You will defend, indemnify, and hold us harmless as well as our affiliates, and respective directors, officers, employees, successors and assigns from and against any loss, damage, judgment, settlement, liability, or expense (including, but not limited to, reasonable attorneys’ fees) related to or arising out of any third-party allegation, claim, lawsuit, or proceeding based on a breach of the Terms, personal injury or damage to property, negligent acts or omissions, strict liability, or willful misconduct by your or your employees or contractors.

 

6. Miscellaneous

 

6.1 Publicity; No Disparagement. We may reference our general business relationship with you for marketing purposes. Neither party will take any action that is reasonably likely to disparage or bring the other party, its products, or its services into disrepute.

6.2 Independent Contractor. In performing the Services, neither of us the employee of the other, but are instead an independent contractor and will be solely responsible for determining the manner and means of performing its obligations hereunder.

6.3 Notices. All notices must be in writing and delivered by a private delivery service such as FedEx, UPS or DHL and will be deemed received by the recipient upon the earlier of delivery by the delivery service or 5 days after deposit with the delivery service. A copy of notices may be delivered by email. Communications in the ordinary course of business however (which do not include any notices related to any dispute under or alleged breach of the Terms or any subscription agreement, any effort to enforce the terms of the or any subscription agreement, or any notice regarding termination of the Terms or any subscription agreement) may be sent via email and need not be copied via fax.

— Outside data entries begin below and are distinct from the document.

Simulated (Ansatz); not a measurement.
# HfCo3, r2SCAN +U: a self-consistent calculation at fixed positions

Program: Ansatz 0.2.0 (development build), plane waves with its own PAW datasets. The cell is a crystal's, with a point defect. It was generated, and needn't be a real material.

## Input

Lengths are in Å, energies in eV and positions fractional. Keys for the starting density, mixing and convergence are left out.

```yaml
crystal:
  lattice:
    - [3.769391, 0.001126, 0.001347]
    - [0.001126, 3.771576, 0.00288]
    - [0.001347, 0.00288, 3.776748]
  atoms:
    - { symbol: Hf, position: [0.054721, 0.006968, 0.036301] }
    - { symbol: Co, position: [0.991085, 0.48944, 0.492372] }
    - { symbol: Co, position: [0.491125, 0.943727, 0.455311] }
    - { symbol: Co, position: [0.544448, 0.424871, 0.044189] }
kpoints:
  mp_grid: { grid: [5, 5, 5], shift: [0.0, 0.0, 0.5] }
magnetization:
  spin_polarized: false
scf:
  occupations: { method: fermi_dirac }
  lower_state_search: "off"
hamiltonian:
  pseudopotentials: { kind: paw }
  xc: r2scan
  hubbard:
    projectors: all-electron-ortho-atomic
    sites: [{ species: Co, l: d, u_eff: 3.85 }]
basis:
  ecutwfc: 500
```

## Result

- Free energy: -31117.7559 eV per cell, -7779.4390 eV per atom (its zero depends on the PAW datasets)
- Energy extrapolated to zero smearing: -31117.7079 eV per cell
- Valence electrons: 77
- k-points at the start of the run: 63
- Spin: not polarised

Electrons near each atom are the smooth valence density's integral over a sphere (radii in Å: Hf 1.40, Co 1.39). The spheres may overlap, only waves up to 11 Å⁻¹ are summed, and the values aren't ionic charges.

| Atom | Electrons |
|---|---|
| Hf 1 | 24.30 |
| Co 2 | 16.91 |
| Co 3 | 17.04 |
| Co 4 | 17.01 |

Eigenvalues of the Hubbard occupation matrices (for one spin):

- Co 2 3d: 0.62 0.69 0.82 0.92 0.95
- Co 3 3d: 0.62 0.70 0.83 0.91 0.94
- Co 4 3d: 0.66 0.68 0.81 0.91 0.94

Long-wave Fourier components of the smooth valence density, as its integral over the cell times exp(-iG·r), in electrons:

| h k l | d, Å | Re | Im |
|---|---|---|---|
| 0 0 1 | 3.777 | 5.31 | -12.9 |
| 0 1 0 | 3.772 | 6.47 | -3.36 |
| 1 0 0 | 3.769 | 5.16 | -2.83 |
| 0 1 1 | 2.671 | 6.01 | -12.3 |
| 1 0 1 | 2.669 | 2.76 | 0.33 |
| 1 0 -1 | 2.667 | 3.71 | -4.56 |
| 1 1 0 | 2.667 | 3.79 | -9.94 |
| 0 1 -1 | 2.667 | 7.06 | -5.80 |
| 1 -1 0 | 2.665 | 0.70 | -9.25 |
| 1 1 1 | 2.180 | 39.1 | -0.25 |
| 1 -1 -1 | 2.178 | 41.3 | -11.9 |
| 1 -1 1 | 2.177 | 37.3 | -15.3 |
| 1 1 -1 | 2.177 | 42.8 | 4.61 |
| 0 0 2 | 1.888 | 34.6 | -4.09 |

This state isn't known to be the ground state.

6.4 Force Majeure. Neither of us will be liable to the other for failure to perform any obligation under this Agreement or any subscription agreement to the extent such failure is caused by a force majeure event (including acts of God, natural disasters, war, civil disturbance, action by governmental entity, strike and other causes beyond the party’s reasonable control).

6.5 Assignment. You may not rights (by operation of law or otherwise) under the Terms or any subscription agreement without our prior written consent, except that you may assign your rights under the Terms or any subscription agreement without our consent in connection with any merger, consolidation, reorganization, sale of all or substantially all of your assets or similar transaction. The Terms will be binding upon and inure to the benefit of ARROW, you, and our respective permitted successors and assigns.

6.6 Governing Law; Arbitration of Disputes. ARROW and you agree that any dispute, claim or controversy arising out of or relating to the Terms or any subscription agreement or the breach, termination, enforcement, interpretation or validity thereof, including the determination of the scope or applicability of this agreement to arbitrate, shall be determined by arbitration before one arbitrator in Los Angeles, California. The arbitration shall be pursuant to JAMS’ Streamlined Arbitration Rules and Procedures. Judgment on the Award may be entered in any court having jurisdiction. This clause shall not preclude you or us from seeking provisional remedies in aid of arbitration from a court of appropriate jurisdiction. In the event of litigation or arbitration arising out of the Terms or any subscription agreement, the prevailing party shall be entitled to reimbursement from the other party for the prevailing party’s reasonable attorneys’ fees and costs and expenses incurred with respect to such. Each party shall otherwise bear its own attorneys’ fees and costs fees related to the subject matter of or arising out of the Terms or any subscription agreement.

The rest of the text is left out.